Institut de France


From Paris Hotels Reviews

Jump to: navigation, search

Institut de France

From the Right Bank and the Louvre, the pedestrian Pont des Arts entices you across the river and into St-Germain. It’s the most charming of all the city’s bridges and a classic place to loiter, taking in the view upstream to the Ile de la Cité and, on fair days, basking in the heat that seems to soak into its wooden planking. The bridge owes its name not to the artists who have long sold their work here but to the institute that sits under the elegant dome on the St-Germain side. This is the Collège des Quatre-Nations, seat of the Institut de France. Of the Institut’s five acasemies of arts and sciences, the most famous is the Académie Française, an august body of writers and scholars whose mission is to award literary prizes and defend the integrity of the French language against Anglo-Saxon invasion. Recent creations include the excellent word courriel for “email”, but rearguard actions against English terms in science, management and webspeak have been hopelessly ineffective. Becoming an Académicien is the ultimate accolade, and the chosen few are known as Immortels – though ironically, by the time they have accumulated enough prestige to be elected, most are not long for this world. The list of Immortels is hardly avant garde: among the forty-strong group at the time of writing, one was a cardinal and just four were women.

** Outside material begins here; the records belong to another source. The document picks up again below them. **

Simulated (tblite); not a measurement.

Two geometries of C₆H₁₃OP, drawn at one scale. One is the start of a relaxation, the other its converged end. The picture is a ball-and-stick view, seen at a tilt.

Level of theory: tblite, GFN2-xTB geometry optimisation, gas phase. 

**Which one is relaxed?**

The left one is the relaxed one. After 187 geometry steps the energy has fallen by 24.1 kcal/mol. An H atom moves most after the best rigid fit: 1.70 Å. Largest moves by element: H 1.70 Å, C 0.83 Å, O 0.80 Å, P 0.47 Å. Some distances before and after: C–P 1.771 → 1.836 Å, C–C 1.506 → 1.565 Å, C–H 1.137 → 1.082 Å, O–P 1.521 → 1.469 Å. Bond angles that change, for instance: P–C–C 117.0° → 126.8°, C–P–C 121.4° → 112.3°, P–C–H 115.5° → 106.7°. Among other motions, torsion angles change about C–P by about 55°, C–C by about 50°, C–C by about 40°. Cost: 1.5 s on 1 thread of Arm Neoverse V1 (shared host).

You’d need an invitation to attend one of the Institut’s lectures, but if you ask politely at the gate and present ID and a couple of photos, you may be given a visitor’s pass for the exquisite Bibliothèque Mazarine (Mon-Fri 10am-6pm; free; M° Mabillon/Pont Neuf), where scholars of religious history sit in hushed contemplation of some of the 200,000 sixteenth- and seventeenth-century volumes, surrounded by rocaille chandeliers, marble busts and Corinthian columns.

Next door to the Institut, at 11 quai de Conti is the Hôtel de Monnaies. In the late eighteenth century this was the Mint, but it’s now reduced to housing the Musée de la Monnaie (Tues-Fri 11am-5.30pm, Sat & Sun noon-5.30pm; €5). Its dry collection of coins and coin-making tools might, at a pinch, appeal to those deeply nostalgic for the franc, or Balzac-lovers curious to see the actual coins that slipped so easily through the fingers of young Rastignac, from the gold Louis to humble sou. To the west of the Institut lies the Ecole des Beaux-Arts, the School of Fine Art, whose glory days gave its name to an entire epoch. It’s occasionally open for exhibitions of work by its students.

West again, at 5bis rue de Verneuil, is the house where iconoclastic pop legend Serge Gainsbourg lived until his death in 1991 – now owned by his film star daughter Charlotte. Over the years, the garden wall was steadily covered by layer upon layer of graffiti quoting famous lyrics like “God smokes Havanas” and aerosol-sprayed versions of Gainsbarre’s distinctive silhouette. Ever since a catastrophic day in April 2000, however, the Mur de Gainsbourg has received regular coats of whitewash. It hasn’t deterred the fans in the slightest, but to get the full effect you’ll have to hope you don’t visit just after the decorators – the official decorators, that is – have visited.